Posted by Rosepixie on October 11, 2009

This is an ad for the television show Californication and it was found in a men’s magazine.

Californication 1The text reads:

Meet Professor Hank Moody.

He’s easy.

Obviously this show would go for sex appeal and objectification in it’s ads.  With a name like that, it would almost seem weird if they didn’t.  What does seem weird is that while the text is referring to the guy, Hank Moody, as “easy” (usually a phrased used to describe a woman), he’s not objectified at all here, only the women around him are.  Now, perhaps we’re supposed to be seeing the world sort of as he does (this was found in a men’s magazine, after all, so that seems like it might be a reasonable assumption).  That explains the female-only objectification, but the phrase “he’s easy” still seems odd.  I’ve just never heard the phrase used in this way to refer to a guy.  It’s used to refer to women all the time, but “he’s easy” is usually only part of a phrase not referencing sex (i.e. “he’s easy on the eyes”).  Clearly it gets their point across here, but I do wonder what made them decide to go with that specific phrase.  It had to have been a deliberate, considered choice.  It seems too unusual not to have been.
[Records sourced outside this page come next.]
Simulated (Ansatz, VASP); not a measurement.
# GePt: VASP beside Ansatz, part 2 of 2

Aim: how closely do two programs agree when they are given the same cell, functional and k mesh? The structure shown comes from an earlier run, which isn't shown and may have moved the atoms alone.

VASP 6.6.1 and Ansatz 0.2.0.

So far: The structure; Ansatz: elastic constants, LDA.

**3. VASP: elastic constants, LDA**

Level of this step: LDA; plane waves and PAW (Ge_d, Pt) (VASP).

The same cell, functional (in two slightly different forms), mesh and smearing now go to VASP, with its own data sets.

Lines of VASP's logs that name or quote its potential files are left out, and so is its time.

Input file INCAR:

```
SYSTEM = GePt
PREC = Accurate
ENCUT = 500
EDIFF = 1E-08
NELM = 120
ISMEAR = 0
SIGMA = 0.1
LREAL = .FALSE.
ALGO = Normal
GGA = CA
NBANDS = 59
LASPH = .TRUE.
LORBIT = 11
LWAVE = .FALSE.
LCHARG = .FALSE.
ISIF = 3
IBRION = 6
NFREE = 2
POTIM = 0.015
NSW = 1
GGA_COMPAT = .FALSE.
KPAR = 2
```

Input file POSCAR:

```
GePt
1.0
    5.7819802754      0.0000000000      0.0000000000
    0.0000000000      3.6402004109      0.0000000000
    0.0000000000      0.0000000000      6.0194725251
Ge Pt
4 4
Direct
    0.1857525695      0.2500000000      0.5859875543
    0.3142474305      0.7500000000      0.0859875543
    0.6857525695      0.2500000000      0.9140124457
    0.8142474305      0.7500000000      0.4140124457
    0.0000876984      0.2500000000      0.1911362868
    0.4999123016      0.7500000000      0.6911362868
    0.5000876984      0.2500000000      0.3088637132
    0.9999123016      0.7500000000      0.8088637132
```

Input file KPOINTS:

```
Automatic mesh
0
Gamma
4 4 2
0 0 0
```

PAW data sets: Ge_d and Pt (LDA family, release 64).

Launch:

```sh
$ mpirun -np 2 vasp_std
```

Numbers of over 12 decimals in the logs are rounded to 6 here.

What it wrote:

Incidentally, I also found it interesting that primarily this ad is objectifying women’s legs.  We can only see one butt, one set of breasts, but four pairs of attractive legs in cute shoes.  Also, interestingly, although there is a black girl and we can see most of her body, it is her breasts we see and the butt in the shot belongs to a white girl.  I’m thinking they were definitely going primarily for legs in this shot and really weren’t thinking about the rest of it (other than making sure that we couldn’t see any of the women’s heads).